I have found myself asking this question time and time again. Am I a woman? Legally I am. To the outside world I appear to be. I can drink, vote, drive, pay bills, hold my own, have a profession. If I decided to conceive a child, pretty much no one would bat an eye or inquire as to how I will be able to afford it, etc. I’m an adult. I am almost 26 years old. According to science, my brain is fully developed. But inside, I often feel like I am 13 years old.
It’s the thirteen year old in me that feels depressed, trapped, not heard, wants to know she’s good enough, be validated, be respected, and know that God is not angry with her or punishing her for her shortcomings. It’s the thirteen year old in me that wants to belong and feels like nobody likes her and is tries to people please and be extra nice (a form of manipulation) in an attempt to gain approval and validation. The thirteen year old me came to the conclusion that she is not good enough because if she was, more good things would happen to her. That’s the thirteen year old me talking.

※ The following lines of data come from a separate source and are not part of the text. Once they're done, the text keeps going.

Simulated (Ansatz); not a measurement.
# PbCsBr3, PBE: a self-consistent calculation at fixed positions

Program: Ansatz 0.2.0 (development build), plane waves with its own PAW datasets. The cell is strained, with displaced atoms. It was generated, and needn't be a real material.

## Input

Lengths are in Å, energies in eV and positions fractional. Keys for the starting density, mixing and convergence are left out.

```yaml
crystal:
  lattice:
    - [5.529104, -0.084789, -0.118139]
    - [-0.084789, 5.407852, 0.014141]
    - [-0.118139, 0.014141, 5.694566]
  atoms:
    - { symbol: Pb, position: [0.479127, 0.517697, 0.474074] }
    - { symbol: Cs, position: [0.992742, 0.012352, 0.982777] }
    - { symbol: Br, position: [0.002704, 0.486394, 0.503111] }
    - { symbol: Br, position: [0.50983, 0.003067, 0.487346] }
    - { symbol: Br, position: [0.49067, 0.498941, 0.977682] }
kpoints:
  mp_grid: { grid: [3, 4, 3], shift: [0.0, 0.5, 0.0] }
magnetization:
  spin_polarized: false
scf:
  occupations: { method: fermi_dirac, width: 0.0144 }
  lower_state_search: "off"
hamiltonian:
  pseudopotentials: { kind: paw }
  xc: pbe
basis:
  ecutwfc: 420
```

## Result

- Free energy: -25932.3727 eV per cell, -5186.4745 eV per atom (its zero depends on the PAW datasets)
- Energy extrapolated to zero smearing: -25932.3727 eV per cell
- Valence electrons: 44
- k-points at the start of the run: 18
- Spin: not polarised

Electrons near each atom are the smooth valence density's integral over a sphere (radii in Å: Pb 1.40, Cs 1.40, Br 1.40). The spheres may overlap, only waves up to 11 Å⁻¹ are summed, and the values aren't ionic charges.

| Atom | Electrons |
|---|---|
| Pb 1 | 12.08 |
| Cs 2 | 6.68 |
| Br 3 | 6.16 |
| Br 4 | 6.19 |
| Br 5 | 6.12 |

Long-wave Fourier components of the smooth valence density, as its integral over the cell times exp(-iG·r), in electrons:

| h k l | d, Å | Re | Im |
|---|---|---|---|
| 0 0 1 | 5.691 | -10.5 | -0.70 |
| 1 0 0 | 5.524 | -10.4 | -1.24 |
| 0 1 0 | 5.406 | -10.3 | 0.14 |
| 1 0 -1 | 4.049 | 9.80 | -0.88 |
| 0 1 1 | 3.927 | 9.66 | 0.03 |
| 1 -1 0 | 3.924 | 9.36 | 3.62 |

The thirteen year old me constantly asks herself why, as likeable as she feels she is, others can’t seem to feel the same way about her. The thirteen year old me then looks into the mirror and decides that maybe its her looks, her choice of dress, her tone of voice, the occasional dark spot or pimple on her face, her darker complexion, her weight gain, her introversion, her somewhat uneven complexion or her hairiness, her armpit length hair being too short or too thin, the fact that maybe she was too loud, too bold, too brave, too brash, not artistic enough, or not being as deeply invested in things as others, etc. And then she becomes scared that the world will see her inadequacies. And she becomes angry because she can’t understand why God, if He created her in His image, would mistreat her by putting people and situations in her life that feel the need to pick her apart and tell her all the ways she was inherently wrong, bad, or inadequate.
Am I a woman? Yes. But I am also 13.